For manufacturing facilities or really any larger building, energy costs aren't just about how much power you use—it's about when you use it. Many businesses overlook the impact of peak energy demand charges, which can drive up electricity costs significantly. At our new facility, we're designing a system that doesn't just reduce overall energy consumption but strategically manages when and how power is used. By doing so, we're avoiding unnecessary expenses and improving long-term efficiency.


Understanding Peak Demand Costs

Most commercial and industrial energy bills include a charge for peak demand—measured as the highest amount of electricity drawn over a short period, often in 15-minute increments. This is the period when the most electricity is being used, typically between 2:00 PM and 7:00 PM, and utilities like ComEd set these charges based on the maximum energy used during these high-demand windows. Even if your average energy use is low, a single spike in demand during these periods can result in monthly fees that far exceed your base consumption costs.

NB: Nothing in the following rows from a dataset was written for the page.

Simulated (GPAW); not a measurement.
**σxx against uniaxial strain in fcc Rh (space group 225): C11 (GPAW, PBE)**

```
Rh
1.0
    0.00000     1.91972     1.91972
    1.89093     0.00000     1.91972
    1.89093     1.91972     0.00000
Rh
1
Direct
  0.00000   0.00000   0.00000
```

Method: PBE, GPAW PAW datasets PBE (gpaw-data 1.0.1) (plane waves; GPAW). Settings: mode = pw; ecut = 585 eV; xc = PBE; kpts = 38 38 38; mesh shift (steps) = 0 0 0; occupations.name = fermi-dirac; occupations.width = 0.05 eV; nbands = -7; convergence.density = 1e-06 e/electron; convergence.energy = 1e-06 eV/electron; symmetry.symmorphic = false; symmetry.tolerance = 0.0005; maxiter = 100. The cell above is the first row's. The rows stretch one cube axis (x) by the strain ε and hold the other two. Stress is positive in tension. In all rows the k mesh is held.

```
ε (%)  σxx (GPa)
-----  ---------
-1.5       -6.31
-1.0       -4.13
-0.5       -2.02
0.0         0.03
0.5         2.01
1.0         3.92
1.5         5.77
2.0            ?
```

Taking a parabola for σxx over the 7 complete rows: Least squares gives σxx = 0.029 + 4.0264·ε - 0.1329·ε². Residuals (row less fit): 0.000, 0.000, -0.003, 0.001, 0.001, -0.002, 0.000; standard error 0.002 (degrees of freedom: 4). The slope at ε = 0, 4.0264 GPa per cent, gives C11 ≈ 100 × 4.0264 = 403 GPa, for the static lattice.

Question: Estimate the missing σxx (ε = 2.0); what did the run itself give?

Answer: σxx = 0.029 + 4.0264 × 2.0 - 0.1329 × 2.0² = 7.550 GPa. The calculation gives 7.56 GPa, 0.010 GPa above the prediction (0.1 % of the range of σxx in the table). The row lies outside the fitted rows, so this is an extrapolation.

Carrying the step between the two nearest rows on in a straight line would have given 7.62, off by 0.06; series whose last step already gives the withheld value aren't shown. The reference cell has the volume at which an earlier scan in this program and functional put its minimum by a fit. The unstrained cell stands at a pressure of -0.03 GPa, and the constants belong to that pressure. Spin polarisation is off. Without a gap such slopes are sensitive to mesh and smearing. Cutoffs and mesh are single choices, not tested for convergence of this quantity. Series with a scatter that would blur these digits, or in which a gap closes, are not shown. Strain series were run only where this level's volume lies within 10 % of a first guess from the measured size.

These peak charges can add up to $1,000–$1,500 per month for our operations. A key challenge for manufacturing is that many processes require multiple high-powered systems—motors, air compressors, and cooling equipment—running simultaneously. Without intervention, these energy spikes are unavoidable. That's why we're implementing a design that flattens these peaks and optimizes energy use.


How We're Managing Demand to Cut Costs

Our approach to energy management includes three key strategies:


1. Leveraging Solar Power to Reduce Midday Demand

Solar energy production aligns well with peak pricing periods, particularly in the summer. By installing solar panels, we can offset a portion of our energy use during the most expensive times of the day. This not only cuts our reliance on the grid but also prevents large spikes in power usage that would trigger higher demand charges.


2. Using Ice Storage for Smarter Cooling

Cooling systems account for a significant portion of industrial energy use, and running chillers during peak hours is a major contributor to demand spikes. Instead of relying solely on traditional air conditioning, our facility will use an ice storage system. Here's how it works:


  • At night, when electricity rates are lower, our system will produce ice and store it in large insulated tanks.

  • During the day, rather than running energy-intensive chillers, the system will use the stored ice to cool the building.


This reduces energy consumption precisely when utility rates are at their highest, lowering overall demand charges.


This concept is already in use at large-scale cooling plants, such as Thermal Chicago's system that serves downtown skyscrapers, including Willis Tower. By integrating it into our facility, we're adopting a proven strategy for demand management at an industrial scale.


3. Incorporating Battery Storage for Peak Load Shaving

Battery storage is another tool we're implementing to smooth out demand peaks. When energy demand starts rising, batteries can provide supplemental power rather than drawing directly from the grid. This allows us to maintain stable energy consumption levels even when multiple systems are running.


Additionally, battery storage positions us to take advantage of Demand Response Programs—incentives offered by utilities to businesses that agree to temporarily reduce power usage during times of grid strain. With automation and predictive energy management systems, we can participate in these programs without disrupting operations, creating another cost-saving opportunity.


The Long-Term Benefits of Smart Energy Design

Beyond immediate cost savings, our approach to peak demand management offers long-term benefits:


  • More predictable operating costs by minimizing exposure to fluctuating energy prices.

  • A reduced environmental footprint by minimizing the need for costly, high emission peaker plants and increasing reliance on renewable energy sources like solar and wind.

  • Scalability for growth—our facility is designed with flexibility in mind, so future expansion won't mean exponentially higher energy costs.


In Illinois, energy sources like nuclear, solar, and wind provide a steady baseline of power. However, during periods of high energy demand—such as hot summer afternoons—utilities often turn to "peaker plants" to meet the surge. These plants, typically powered by natural gas or coal, are older and more expensive to operate due to high fuel costs and maintenance requirements. They also have a higher environmental impact compared to baseline energy sources. The energy generated during peak demand is both more expensive and more polluting, which is why managing peak demand is critical for cost reduction and environmental sustainability.


By implementing our energy strategies—like solar panels, ice storage, and battery integration—we are reducing our reliance on these costly and environmentally harmful peaker plants. This helps to lower both our operational costs and the environmental impact of our facility, contributing to a more sustainable and resilient energy system.


More to Come!

We’re excited to share more about the specific systems we plan to implement, including our solar panel array, ice storage system, and battery integration. As we move closer to operation, we’ll also be sharing real-time data that will provide valuable insights into our energy management strategies and their effectiveness.